Ledesma: [irritated that was no answer] What the f***?
Ledesma: [sounding like she was caught off-guard] I need an ambulance at…
McFarland: Well, okay, first of all you don’t need to swear over 911, and slow down…
Ledesma: Send me a f****** ambulance!
[Officer hangs up]
Three calls to 911 later, Ledesma still received no help from the officer who called her an a** and a buffoon in response to the scared 17-year-old’s reaction. Leaving her older brother with her father, Ledesma walked a few blocks to the Lincoln Park police station and demanded an ambulance and the 911 officer’s name. She was then arrested by McFarland for disorderly conduct and, “abusing 911,” which she clearly wasn’t.
Since this fiasco, all charges have been dropped against the girl, and the cop received two weeks suspension without pay, as well as sensitivity training. The family hired a lawyer and, as of this publication, is prepared to settle out of court.
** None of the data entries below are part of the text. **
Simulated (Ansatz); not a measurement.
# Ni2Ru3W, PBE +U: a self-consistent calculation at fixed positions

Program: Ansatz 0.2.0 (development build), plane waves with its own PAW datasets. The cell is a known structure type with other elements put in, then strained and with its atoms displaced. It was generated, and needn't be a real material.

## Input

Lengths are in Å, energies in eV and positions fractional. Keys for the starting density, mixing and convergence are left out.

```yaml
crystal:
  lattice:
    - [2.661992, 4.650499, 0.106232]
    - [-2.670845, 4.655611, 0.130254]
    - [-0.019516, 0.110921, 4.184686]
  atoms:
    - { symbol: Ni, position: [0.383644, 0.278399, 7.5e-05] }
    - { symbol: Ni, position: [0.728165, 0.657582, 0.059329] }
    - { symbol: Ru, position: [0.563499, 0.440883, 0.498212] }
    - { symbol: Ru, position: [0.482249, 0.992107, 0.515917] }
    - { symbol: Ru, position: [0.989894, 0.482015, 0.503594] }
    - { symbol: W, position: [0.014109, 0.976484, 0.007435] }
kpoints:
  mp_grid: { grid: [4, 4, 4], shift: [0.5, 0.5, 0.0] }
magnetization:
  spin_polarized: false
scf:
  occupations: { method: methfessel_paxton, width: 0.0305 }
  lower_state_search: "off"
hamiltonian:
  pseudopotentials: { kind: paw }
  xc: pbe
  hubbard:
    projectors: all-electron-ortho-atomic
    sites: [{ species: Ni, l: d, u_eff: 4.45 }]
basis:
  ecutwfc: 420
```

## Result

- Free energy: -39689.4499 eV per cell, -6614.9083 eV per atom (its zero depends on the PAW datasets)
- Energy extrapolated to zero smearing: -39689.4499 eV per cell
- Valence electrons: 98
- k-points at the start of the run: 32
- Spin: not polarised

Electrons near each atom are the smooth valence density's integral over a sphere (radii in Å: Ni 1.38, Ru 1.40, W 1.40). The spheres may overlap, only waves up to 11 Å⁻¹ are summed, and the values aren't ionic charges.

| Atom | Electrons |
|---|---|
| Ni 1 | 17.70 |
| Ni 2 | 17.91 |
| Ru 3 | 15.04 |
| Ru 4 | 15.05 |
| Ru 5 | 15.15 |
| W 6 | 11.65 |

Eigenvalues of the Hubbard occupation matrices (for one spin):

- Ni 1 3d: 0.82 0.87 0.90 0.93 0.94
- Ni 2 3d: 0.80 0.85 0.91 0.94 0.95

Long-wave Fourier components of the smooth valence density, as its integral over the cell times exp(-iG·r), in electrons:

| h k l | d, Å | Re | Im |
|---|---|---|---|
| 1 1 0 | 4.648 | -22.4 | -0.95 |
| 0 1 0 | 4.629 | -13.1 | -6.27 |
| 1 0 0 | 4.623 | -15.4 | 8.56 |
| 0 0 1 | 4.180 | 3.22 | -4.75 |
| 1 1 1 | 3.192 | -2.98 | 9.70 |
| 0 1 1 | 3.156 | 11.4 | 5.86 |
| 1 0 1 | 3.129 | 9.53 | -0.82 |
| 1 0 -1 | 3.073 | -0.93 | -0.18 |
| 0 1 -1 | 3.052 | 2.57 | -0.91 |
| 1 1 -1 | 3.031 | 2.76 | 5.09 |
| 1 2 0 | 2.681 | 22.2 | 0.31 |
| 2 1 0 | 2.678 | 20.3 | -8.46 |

When listening to the tapes, one learns that 911 calls are recorded and the caller can be heard even before the officer answers the call. The girl clearly wasn’t swearing at the officer during the first call, and was caught off guard. The real question is, why did the police officer react the way he did and refuse to ask the caller what was wrong in the first place?
My experience with police officers is limited but profound, because I volunteered with our local Sheriff’s Department for a few years during high school. Police work was my first love, so I was acutely aware of the attitudes many officers had.
First of all, many police officers do what they do because they have control issues or think they are on a higher plain than most people to begin with. With the badge comes a god-like sense of elitism and entitlement, and these attributes only become more pronounced the saltier they get. Years of dealing with public douchebaggery and getting dumped on leave officers bitter and often with a short, sometimes violent temper. Their unique working environment often breeds anger, racial bigotry, and an extreme dislike/pre-judgment towards pretty much anyone without some sort of a public badge. I’m not saying all police offers are like this, because I met many funny, down-to-Earth guys on the force, but most people can’t let the day’s happenings roll off of them. Many take it personally. Some snap during a random call and never come back.
I don’t claim to know Officer McFarland’s personal situation, but I do know he has served for twenty years as a Lincoln Park police officer and not made a public apology to this family. Hopefully this situation will be brought to the attention of 911 call operators throughout the US, in hopes of avoiding a repeat occurrence.